After leaving Bathurst I headed north into an area where a lot of gold was discovered in 1851. The first town was Wattle Flat, but it can hardly be called a town now.
To quote Wikipedia again “It is said that, at the peak of the gold boom, the area had a population of 20,000 and Wattle Flat had ten hotels, four large stores and several smaller ones. By 1932, the population had fallen to around 400.”
It’s hard to believe it was as big as that as now there is just a string of houses and one general store.
I spent about an hour sketching here. This is rather an eclectic page but it was fun to do.
Note: I decided to buy a tube of WN Yellow Ochre after Chris mentioned how much she had used it. Generally I prefer a raw sienna colour as it creates grey when mixed with blue rather than green, but at the moment I want a more yellowish earth colour. I’m still using Monte Amiata Natural Sienna but I’m enjoying the Yellow Ochre(YO) as well. I’m just squeezing a little YO into the corner of my palette when I need it.
My destination for the day was Hill End (the most well-known Gold Rush town in NSW?) but on the way I stopped at Sofala. It is a gorgeous little town with narrow streets and lots of heritage buildings!
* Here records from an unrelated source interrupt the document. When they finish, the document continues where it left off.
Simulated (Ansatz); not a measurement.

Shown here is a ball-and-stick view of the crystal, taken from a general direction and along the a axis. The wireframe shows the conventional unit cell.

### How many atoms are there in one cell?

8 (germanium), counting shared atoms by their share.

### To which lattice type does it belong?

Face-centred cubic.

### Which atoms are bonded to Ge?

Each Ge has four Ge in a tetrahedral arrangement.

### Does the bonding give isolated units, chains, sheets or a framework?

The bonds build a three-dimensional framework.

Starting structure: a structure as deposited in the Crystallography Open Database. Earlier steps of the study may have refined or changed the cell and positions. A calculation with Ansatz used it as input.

Before planning this trip I had not heard of Sofala before, but these paintings by Russell Drysdale and Donald Friend were familiar. The top photo is roughly the same view… but when I was on location I was facing the other direction when trying to find the view.
There was a lot to sketch but as the road was narrow and cars coming and going I found it hard to find a spot to sit and sketch. Here is my (almost) finished spread. Since taking this photo I extended my notes down the full column as a background to the rusty bushranger and it looks much better.
Note: I’m absolutely loving the layout options of this A4 vertical moleskine and have been doing lots of experiments. When I used these books in 2019 (big Europe trip) I found that I often filled double page spreads with a single sketch. I seem to be generally working smaller so far this trip. It might be because of the smaller scale buildings that I’m seeing.
Final stop for the day was Hill End. National Parks site says this about it “Hill End is not your run-of-the-mill gold rush town. A small village full of original Victorian buildings, it’s also home to a thriving community of artists, artisans, poets and painters.”
I didn’t meet anyone from this community as I arrived at 3pm on Monday afternoon and left early Tuesday morning. However I did meet a fellow sketcher! This day was my first solo sketching day since Chris left, so it was super fun to meet Errol from QLD and sketch with him. He started sketching as a result of Mike Daikubara‘s book Sketch Now Think Later. Small world!
The next morning I got up early and guess who was already sketching at the spot I had decided on?
This cottage is a favourite to photograph due to its fence! When I got up after I finished my sketch what did I see behind me…
First kangaroo of the trip!
I did a quick drive around the town (and the afternoon before I had gone through the visitor centre) but I made the decision not to do too much in Hill End. I want to keep it for another visit!
Visiting these three gold rush towns was a lovely way to start the solo sketching part of my trip. At this stage already I’m thinking that I might tire soon of rusty roofs! Also, I’m more interested in streetscapes than individual buildings as many of the old buildings in NSW are very similar.
Oh! I feel so incredibly privileged to be able to go on this trip and I’m loving every minute of it!